My relationship with my mom today couldn't be better. She loves the Lord. My brother is the complete opposite. My brother played professional baseball for 3 or 4 seasons. He was responsible. But we have a great relationship. I see them 2 or 3 times a year. And we have the best fellowship. You know, we wake up. We usually turn on a Bible study. And we just talk about the Lord. And we're laughing. You know, we're crying. We're just having these awesome moments. And it's all because of God's restoration.

I am program manager at ETLC. As I minister to people that were in the same place as me, my life has never been as full. I've never had as much influence. I've never had as much respect. You know, people come to me, they trust me. I represent people now. I go to court with people like I'm their representation. That's crazy. You know. So God has really given me back everything and more.

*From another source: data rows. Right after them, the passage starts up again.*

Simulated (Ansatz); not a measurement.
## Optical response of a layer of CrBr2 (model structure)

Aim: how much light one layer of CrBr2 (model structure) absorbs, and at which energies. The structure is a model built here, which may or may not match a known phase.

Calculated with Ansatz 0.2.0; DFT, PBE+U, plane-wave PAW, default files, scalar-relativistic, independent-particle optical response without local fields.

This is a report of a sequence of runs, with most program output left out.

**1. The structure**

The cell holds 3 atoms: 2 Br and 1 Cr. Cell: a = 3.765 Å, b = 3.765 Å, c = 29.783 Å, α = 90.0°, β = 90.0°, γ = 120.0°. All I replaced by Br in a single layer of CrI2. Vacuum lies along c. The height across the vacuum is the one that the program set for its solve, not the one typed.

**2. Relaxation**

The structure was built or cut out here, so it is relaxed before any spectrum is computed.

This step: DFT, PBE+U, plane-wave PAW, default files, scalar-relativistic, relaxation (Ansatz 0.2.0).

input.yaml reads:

And for me, it's perfect because I can tell you every single way on how to mess up relationships. You know, you're a pastor? I messed that one up. Youth pastor? I messed that one up. So for me, I've messed up in so many areas. I can help anybody, right? Wherever you're messing up, I can kind of point you in the right direction. So for me, I feel like God uniquely called me here at ECTLC.

Full Circle

There were so many times in my life when I was trying to make sense of things. You know, I thought I was supposed to be a pastor here, and it didn't happen. You know, I thought I was supposed to be a YouTuber here, and it didn't happen. And so, for a huge part of my life, I was trying to make sense of everything. But now I can honestly say that my life makes sense. 

I worked for Staples and I get fired. And I never understood why I worked at Staples? And now that I'm the program director, I understand where that management experience went, what that was, because the things that I learned that I thought that I lost, God has brought all of that full circle. The seminary that I never finished at Calvary Chapel School of Ministry? Now I have a backing and an idea of where I want to teach Bible studies when I teach the guys.

So there's different areas of my life where I thought they were a waste of time. But actually, God was just waiting to redeem those areas. It's remarkable that I always thought I was on the wrong track, and then I realized I'm on the right track the whole time. 

My Message to You

For the person that's in my shoes before they came back to Christ, maybe they're still in the addiction, my number one piece of advice would be to sell out. You know that what you're doing isn't working. And so it's going to take radical change. It might be coming to a place like ECTLC. It might be going to the crossroads mission in Yuma. I don't know where you're at, but I do know that there is a place where you can go.

And so I feel that it's not too late. You know, if you still have breath in your lungs, you still have a shot. And so I just give you that encouragement. The Lord says that he doesn't cast away anybody that seeks him. And so if you'll just seek the Lord, man, he'll make a way for you to get there.